If I want to speak Navajo with my friend on the phone, I shouldn’t have to clear it first with the phone company.
Some proponents of other VoIP encryption schemes say that it offends their sensibilities to see ZRTP negotiate the cryptographic keys in the media stream, instead of in the signaling layer, as other VoIP encryption schemes do. They call it a “layer violation”. But to me (and to a number of other protocol designers I’ve talked to), it seems clear that the signaling should take care of its own key negotiation for signaling authentication, and the media layer should negotiate its own keys for media encryption. The two layers should each take care of their own cryptographic needs. If anything, doing the media encryption key negotiation in the signaling layer is the real layer violation.
In the same vein, I don’t feel that the VoIP service providers can always be trusted to act with my interests in mind, so I don’t want to involve their SIP servers in my encryption key negotiations. If I want to speak Navajo with my friend on the phone, I shouldn’t have to clear it first with the phone company. It’s just none of their business. And that’s part of what makes ZRTP so broadly appealing.

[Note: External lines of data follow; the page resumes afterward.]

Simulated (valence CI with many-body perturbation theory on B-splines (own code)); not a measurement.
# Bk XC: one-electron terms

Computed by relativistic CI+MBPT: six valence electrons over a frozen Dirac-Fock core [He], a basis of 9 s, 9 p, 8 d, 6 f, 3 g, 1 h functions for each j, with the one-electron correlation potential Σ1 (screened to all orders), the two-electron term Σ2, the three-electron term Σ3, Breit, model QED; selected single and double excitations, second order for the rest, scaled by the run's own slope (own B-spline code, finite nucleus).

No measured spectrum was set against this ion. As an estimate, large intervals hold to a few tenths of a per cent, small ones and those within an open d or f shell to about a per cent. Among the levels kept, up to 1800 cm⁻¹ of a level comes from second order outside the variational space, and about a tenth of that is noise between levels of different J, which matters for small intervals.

It’s also worth noting that traditional secure telephones in the PSTN world, such as the AT&T TSD-3600 or the STU-III, did all their key negotiations in the media stream. They used a modem to establish a digital channel on a normal voice grade phone line, negotiated their keys, and sent an encrypted voice stream all on the same channel. No one called it a layer violation. This is the way secure phones always worked before VoIP came along.